Being preternaturally gifted at something seems so exhausting. Mastering an objectively difficult skill and then flaunting it at will in the name of justifying the hours and decades of lonely, diligent work and commitment—it’s indulgent and, frankly, rude to the rest of us. And then to impose that indulgence on a medium designed to deliver the basest, most escapist thrills shouldn’t make sense. The point of Eddie Van Halen was not merely that he was a generational musical genius who invented an entire way of playing and presenting the electric guitar in pop music, it was that he made this feel simultaneously effortless and alien. He was not the first person to bring classically trained chops to hockey arenas, but he may have been the first to do it wearing overalls.
Between the formidable spectacle of his own lead singer and the how-did-he-do-that gawping at his skill, it was easy to overlook Eddie’s pure style. Hearing his name, you’re as likely to picture his face as his guitar’s trademark criss-cross design, red with white and black stripes, a distinct color scheme that certainly no other guitar-wielding artists have used to create an identity since. He did physically impossible things with a musical instrument in mid-air during loud and dumb rock songs and somehow came off as understated, managing to carve out a lane between artful DIY punk—he built and painted that guitar himself—and total bombast. Even as his band was redefining what excess looked like at their early-’80s peak, he seemed like the grounded one (even if the coke dealers of the greater Los Angeles area might beg to differ). What he did transcended genre, and even music itself, turning guitar playing into sport. Even if you didn’t care for that development, you still understood that he was Jordan.
Edward Van Halen’s destiny as a maestro was never in question: His middle name was Lodewijk, in honor of Ludwig van Beethoven, a cute family dare he later bestowed on his own son, who shares a first name with Wolfgang Mozart. His father Jan was a professional saxophone and clarinet player in Holland before the family emigrated to California in the early 1960s, so Eddie and his older brother Alex were omnivorous, omni-talented musical prodigies at a young age. Yet when the brothers started playing in bands in the early ’70s they never seemed particularly tempted by the extravagances of heavy metal or prog rock, ostensibly natural destinations for their outsized abilities and vocabularies. Instead they were drawn into the burgeoning backyard kegger circuit in the San Gabriel Valley, honing their craft for as long as it took before a neighbor called the cops.

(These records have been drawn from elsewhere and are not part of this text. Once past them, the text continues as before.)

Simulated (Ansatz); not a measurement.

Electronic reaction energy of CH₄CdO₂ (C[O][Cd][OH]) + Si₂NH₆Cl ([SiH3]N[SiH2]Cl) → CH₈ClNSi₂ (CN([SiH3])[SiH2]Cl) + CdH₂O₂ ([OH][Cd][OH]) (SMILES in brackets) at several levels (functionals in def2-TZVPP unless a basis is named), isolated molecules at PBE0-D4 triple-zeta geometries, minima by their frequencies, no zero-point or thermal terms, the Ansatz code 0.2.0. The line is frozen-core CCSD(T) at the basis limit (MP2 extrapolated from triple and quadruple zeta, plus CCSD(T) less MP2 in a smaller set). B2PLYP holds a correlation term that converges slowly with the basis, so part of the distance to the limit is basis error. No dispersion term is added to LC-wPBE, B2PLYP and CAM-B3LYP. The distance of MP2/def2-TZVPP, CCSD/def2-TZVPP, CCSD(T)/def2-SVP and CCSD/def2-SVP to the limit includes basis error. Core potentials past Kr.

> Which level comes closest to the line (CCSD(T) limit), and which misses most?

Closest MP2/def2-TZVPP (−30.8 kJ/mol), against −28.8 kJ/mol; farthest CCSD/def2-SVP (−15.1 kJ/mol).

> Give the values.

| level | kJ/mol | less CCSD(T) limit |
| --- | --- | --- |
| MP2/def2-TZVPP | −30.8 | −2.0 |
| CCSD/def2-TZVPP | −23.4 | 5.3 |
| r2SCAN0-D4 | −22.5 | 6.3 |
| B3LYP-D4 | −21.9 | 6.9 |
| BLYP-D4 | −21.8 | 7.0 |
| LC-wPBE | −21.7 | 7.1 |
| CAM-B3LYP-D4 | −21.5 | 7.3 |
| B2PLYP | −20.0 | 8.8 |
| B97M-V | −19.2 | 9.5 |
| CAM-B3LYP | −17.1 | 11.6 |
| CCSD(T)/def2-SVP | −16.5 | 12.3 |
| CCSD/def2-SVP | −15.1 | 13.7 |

Over the course of six albums between 1978 and 1984, Van Halen—the brothers along with bassist Michael Anthony and singer/jester David Lee Roth—became a larger-than-life global juggernaut without ever abandoning their pool-party roots and values. (It’s no accident that Jeff Spicoli blew the reward money he got for rescuing Brooke Shields on hiring Van Halen to play his birthday.) Each record clocked in at a lean half-hour, with vaguely kitschy covers sprinkled among songs about fucking, cars, and fucking in cars, as well as instrumentals designed to showcase Eddie’s inimitable and yet endlessly imitated hyperkinetic finger-tapping technique. This formula found its perfect form on 1981’s Fair Warning and its most commercially successful—and final—form on 1984’s 1984. After Roth was replaced by Sammy Hagar in 1986 at the dawn of the CD era, the albums grew longer and more ponderous, if no less a showcase for Eddie.
The band’s dynamic revolved around the tension between two dueling focal points with differing but equally acrobatic energies (even if the secret weapon was actually Anthony’s ecstatic background vocals). But if Eddie’s playing had to rise to the level of Roth’s showmanship (or, more likely, vice versa), so did his own aesthetics. He wouldn’t dare compete with Diamond Dave’s logorrhea, instead talking softly and carrying a big and uniquely ornamented axe. He started cobbling together his own guitars in the early years of the band, modifying them to his particular standards, before he painted the original “Frankenstrat” guitar in early 1979; his choice of red was to throw off the copycat guitarists who’d already emerged.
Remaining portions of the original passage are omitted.